Example: This will return every combination of customer and order (i.e., all possible pairs of customers and orders):


SELECT Customers.CustomerName, Orders.OrderID
FROM Customers
CROSS JOIN Orders;

SELF JOIN

A self join is a join of a table with itself. It is useful when you need to compare rows within the same table.

Example: This query returns employees and their managers, using the same Employees table for both the employee and the manager:


SELECT A.EmployeeName AS Employee, B.EmployeeName AS Manager
FROM Employees A
JOIN Employees B ON A.ManagerID = B.EmployeeID;

NULL Functions

SQL provides various functions to handle NULL values in tables effectively. These functions are particularly useful in ensuring data completeness and handling conditional scenarios in queries.

ISNULL()

Replaces NULL with a specified value.

Example: This query replaces NULL in column1 with 'default_value':


SELECT ISNULL(column1, 'default_value') AS column1_with_default
FROM table_name;

NULLIF()

Returns NULL if two expressions are equal; otherwise, returns the first expression.

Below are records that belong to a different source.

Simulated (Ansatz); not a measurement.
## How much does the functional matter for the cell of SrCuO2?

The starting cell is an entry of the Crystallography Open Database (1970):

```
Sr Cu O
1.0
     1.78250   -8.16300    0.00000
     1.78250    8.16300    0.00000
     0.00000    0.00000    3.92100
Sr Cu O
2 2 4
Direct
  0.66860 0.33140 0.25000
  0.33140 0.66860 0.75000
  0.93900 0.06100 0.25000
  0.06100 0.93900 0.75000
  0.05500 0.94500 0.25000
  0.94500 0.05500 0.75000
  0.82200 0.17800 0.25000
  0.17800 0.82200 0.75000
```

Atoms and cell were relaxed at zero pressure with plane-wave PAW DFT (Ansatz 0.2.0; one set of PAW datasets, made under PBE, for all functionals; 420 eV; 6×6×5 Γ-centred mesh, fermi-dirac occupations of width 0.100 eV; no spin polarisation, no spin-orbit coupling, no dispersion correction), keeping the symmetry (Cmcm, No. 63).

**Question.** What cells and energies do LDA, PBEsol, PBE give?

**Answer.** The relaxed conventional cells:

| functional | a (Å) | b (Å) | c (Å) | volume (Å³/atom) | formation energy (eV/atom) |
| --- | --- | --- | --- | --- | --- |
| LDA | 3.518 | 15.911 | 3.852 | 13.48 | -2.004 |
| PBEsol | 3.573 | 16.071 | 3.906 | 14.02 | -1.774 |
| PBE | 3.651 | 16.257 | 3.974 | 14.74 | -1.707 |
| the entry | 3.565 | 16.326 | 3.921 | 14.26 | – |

Example: This query returns NULL if column1 and column2 are equal:


SELECT NULLIF(column1, column2) AS result
FROM table_name;

COALESCE()

Returns the first non-NULL expression in a list of arguments.

Example: This query returns the first non-NULL value from column1, column2, or 'default_value':


SELECT COALESCE(column1, column2, 'default_value') AS first_non_null
FROM table_name;

Window Functions

Window functions perform calculations across a set of table rows that are related to the current row.

ROW_NUMBER()

A window function that assigns a unique row number to each row in a result set.

Example: This query assigns a unique row number to each student based on their score:


SELECT Name, Score, ROW_NUMBER() OVER (ORDER BY Score DESC) AS RowNum
FROM Students;

RANK()

A window function that assigns a rank to each row within a partition, with gaps in ranking for tied values.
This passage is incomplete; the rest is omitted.